Speaking as a local I can tell you that Seattle, and King County, politics have been dominated by one party for so long that we have descended into a kind of Chicagoan slime pit of corruption and political hackery. Just look at the mess of our last governor's election for an example.
The fact the 'one party' in this case is the Democrats is besides the point; this kind of thing seems to happen anytime one group maintains a power base for too long. After all, they get to pick the lawyers and the agency directors. They get to control the big projects and grant the resulting contracts. They get to set the budgets to reward or discipline as needed. What else can come of that kind of thing but corruption?
The real issue here is the fact that they are starting to use any tool at their disposal to supress dissent. An indication, I hope, that the pendulum has swung the full extent of its arc in this direction and will start to return towards the center.
This is not a new ploy. California Congressman David Dreier pulled the same stunt last year, filing a complaint with the FEC against KFI and Clear Channel radio hosts John and Ken, claiming that the John and Ken Show's Fire Dreier Campaign was an illegal in-kind contribution.
You have a right to free speech but not speech that costs more than $0.00
Never have i understood the logic of Buckley v. Valeo, equating "spending money" with "free speech."
A little thought experiment here: Is there any expression of your ideas, other than speaking out loud with your unamplified voice, that does not involve the expenditure of money? I can't think of any. Entering a comment on a blog requires a functioning computer (which costs money), and a functioning website (which also costs money). Posters and flyers? Money. And so forth.
Now, do you really think that the right to free speech is really nothing more than the right to conversation? If not, then I think you are well on your way to understanding why regulating the expenditure of money used to communicate your ideas is the regulation of the communication of your ideas, and an infringement on your right to free speech.
If there's two things the founding fathers managed not to conflate, it's speech and commerce.
Except that the founding fathers did not understand "commerce" to include "spending money."
That's it, no more opinions from me until people that I agree with pay up!
The advocacy is the _show_ not an ad. You can tell them apart easily because the show draws audience, and an ad drives them away.
The _show_, which produces the audience in the first place, is what makes ads have value at all; and selling audience to advertisers is the business of the radio station.
So, in short, the radio station has a right to engage in its business, selling audience, and the courts can butt out.
Incidentally John & Ken suck since they went political and celebrity trial all the time. The old whimsy was great, on KABC and KFI before that. Then they discovered that women listen and went template.

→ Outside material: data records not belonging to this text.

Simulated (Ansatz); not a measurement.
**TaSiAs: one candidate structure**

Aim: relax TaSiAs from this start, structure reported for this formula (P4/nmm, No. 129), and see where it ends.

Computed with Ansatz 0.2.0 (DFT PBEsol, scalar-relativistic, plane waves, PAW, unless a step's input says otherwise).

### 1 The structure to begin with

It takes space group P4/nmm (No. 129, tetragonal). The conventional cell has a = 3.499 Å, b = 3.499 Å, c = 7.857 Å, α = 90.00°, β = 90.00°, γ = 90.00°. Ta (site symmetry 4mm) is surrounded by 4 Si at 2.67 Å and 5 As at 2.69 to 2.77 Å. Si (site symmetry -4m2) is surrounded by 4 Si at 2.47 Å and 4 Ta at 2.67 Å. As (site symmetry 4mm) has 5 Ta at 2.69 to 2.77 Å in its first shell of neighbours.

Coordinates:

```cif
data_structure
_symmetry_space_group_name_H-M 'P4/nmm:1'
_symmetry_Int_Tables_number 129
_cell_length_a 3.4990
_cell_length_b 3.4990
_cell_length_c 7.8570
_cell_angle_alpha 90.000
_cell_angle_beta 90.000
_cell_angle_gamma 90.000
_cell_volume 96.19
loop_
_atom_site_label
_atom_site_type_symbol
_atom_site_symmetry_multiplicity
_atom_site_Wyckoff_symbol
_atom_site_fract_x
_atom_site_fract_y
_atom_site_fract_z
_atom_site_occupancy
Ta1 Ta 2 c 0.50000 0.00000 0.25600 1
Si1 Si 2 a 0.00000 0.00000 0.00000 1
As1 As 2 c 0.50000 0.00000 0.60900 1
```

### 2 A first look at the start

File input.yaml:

You have a right to free speech but not speech that costs more than $0.00
Since there are paid speakers, and as RC Dean points out, speaking in nearly any medium costs money, all speech is commerce. Speaking freely(financially) and silence also affect interstate commerce therefore are subject to regulation. Sigh
By the way, who's surprised that pols and lawyers are using campaign finance laws against regular citizen rather than the other way around?
David - nobody around here, I'll bet. It only helps those already in office.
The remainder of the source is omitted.